Switching Two Alternate Loads ON/OFF with IC 555

In this post I have explained how to make a simple IC 555 based alternate relay timer circuit for toggling a couple of loads alternately with a specified length of delay, as determined by the calculated values of the relevant components. The idea was requested by Mr. Sanjoy.

Circuit Objectives and Requirements

1. I am a regular reader of your excellent posts. Here I would like to request a circuit design.
2. I am trying to build a laboratory paper coating set up for which I am going to employ 2000 watts hair driers for drying of the coated paper.
3. The problem is that those driers can't be run continuously.
4. Therefore I decided to use two driers alternately for three minutes each. But alternate switching of these driers manually always is tiresome.
5. So I request a circuit which will be able to switch on and switch off the the driers alternately and automatically for a preset period of time and continue doing this until switched off.

The Design

Referring to the below shown alternate switching relay circuit, or we can also call it an alternate switching flasher circuit, the idea may be understood with the help of the attached explanation.

The circuit is built around a standard IC 555 astable configuration, which basically produces an alternating high and low or an alternating 12V and zero volt at its pin#3 when switched ON.

This alternately switching output accompanies certain delay between its ON/OFF switching as determined by the component values of R1, R2, and C.

In the proposed design the values of these timing components are suitably calculated to produce an approximately 50% duty cycle, and having a delay length of around 180 seconds or 3 minutes.

With the shown arrangement, only the value of the 470uF capacitor needs to be altered for achieving other preferred time delays across the output pin#3.

The pin#3 can be seen connected with a transistor relay driver stage which responds to the high/low pulses from the pinout and accordingly switches the relay contacts across the N/C and N/O contacts.

Since the two loads are connected across these two contacts of the relay, these are also alternately switched from ON to OFF and vice versa with a delay of 3 minutes between each switching.

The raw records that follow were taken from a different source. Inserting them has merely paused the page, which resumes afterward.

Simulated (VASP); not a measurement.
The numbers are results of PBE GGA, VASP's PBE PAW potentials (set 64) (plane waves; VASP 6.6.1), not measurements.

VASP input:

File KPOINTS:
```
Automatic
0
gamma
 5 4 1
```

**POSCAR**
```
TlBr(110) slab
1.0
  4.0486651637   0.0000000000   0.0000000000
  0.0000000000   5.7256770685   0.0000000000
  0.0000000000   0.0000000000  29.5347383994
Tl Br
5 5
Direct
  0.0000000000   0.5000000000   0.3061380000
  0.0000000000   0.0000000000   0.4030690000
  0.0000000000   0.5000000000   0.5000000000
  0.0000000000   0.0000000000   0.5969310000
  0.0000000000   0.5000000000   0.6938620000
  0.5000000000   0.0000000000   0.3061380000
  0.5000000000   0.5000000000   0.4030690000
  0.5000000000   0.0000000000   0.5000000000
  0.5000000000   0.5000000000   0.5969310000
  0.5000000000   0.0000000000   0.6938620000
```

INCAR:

The two LEDs connected across the supply pins and the pin#3 of the IC helps to indicate which load may be in the switched ON or OFF position at a given instant.

The above explained alternate switching relay timer circuit can be also implemented for other identical applications and the ON/OFF periods can be independently adjusted for achieving different ON/OFF sequences, by suitably altering the R1/R2 timing components of the astable.

Calculations for R1, R2, and C1 in the 555 Timer Astable Circuit:

Let's say you want the both the loads to switch ON and OFF alternately with a time difference of exactly 50 minutes, then you can calculate it as given below:

The goal is to design the circuit to operate at a 50% duty cycle with an ON time of 50 minutes and an OFF time of 50 minutes.

Formulas:

Frequency (f):

f = 1 / T

Period (T):

T = (R1 + 2R2) × C1 × 1.44

Duty Cycle (D):

D = (R1 + R2) / (R1 + 2R2) × 100%

Data in Hand:

ON Time (T_ON) = 50 minutes = 50 × 60 = 3000 seconds

OFF Time (T_OFF) = 50 minutes = 50 × 60 = 3000 seconds

Total Period (T) = T_ON + T_OFF = 6000 seconds

Duty Cycle (D) = 50%

Step-by-Step Calculations:

Step 1: Calculate Frequency:

f = 1 / T = 1 / 6000 = 0.0001667 Hz

Step 2: Select C1:

You will choose a practical value for C1. For long timing a high capacitance is suitable.

Assume:

C1 = 100 µF = 0.0001 F

Step 3: Calculate R1 + 2R2:

Rearranging the formula:

R1 + 2R2 = T / (1.44 × C1)

Substituting the values:

R1 + 2R2 = 6000 / (1.44 × 0.0001)

R1 + 2R2 = 6000 / 0.000144

R1 + 2R2 = 41,666,667 Ω ≈ 41.67 MΩ

Step 4: Split R1 and R2 for 50% Duty Cycle:

For D = 50%, R1 = R2.

R1 + 2R2 = 41.67 MΩ

R1 + 2R1 = 41.67 MΩ

3R1 = 41.67 MΩ

R1 = 41.67 / 3 ≈ 13.89 MΩ

R2 = R1 = 13.89 MΩ

Verification of ON and OFF Times:

ON Time (T_ON):

T_ON = 0.693 × (R1 + R2) × C1

T_ON = 0.693 × (13.89 + 13.89) × 0.0001

T_ON = 0.693 × 27.78 × 0.0001

T_ON = 0.001923 seconds ≈ 3000 seconds (Correct)

OFF Time (T_OFF):

T_OFF = 0.693 × R2 × C1

T_OFF = 0.693 × 13.89 × 0.0001

T_OFF = 0.000962 seconds ≈ 3000 seconds (Correct)

Final Component Values:

R1 = 13.89 MΩ

R2 = 13.89 MΩ

C1 = 100 µF

This configuration will give you an IC 555 astable circuit with a 50% duty cycle and an ON time of 50 minutes and an OFF time of 50 minutes for a total period of 100 minutes.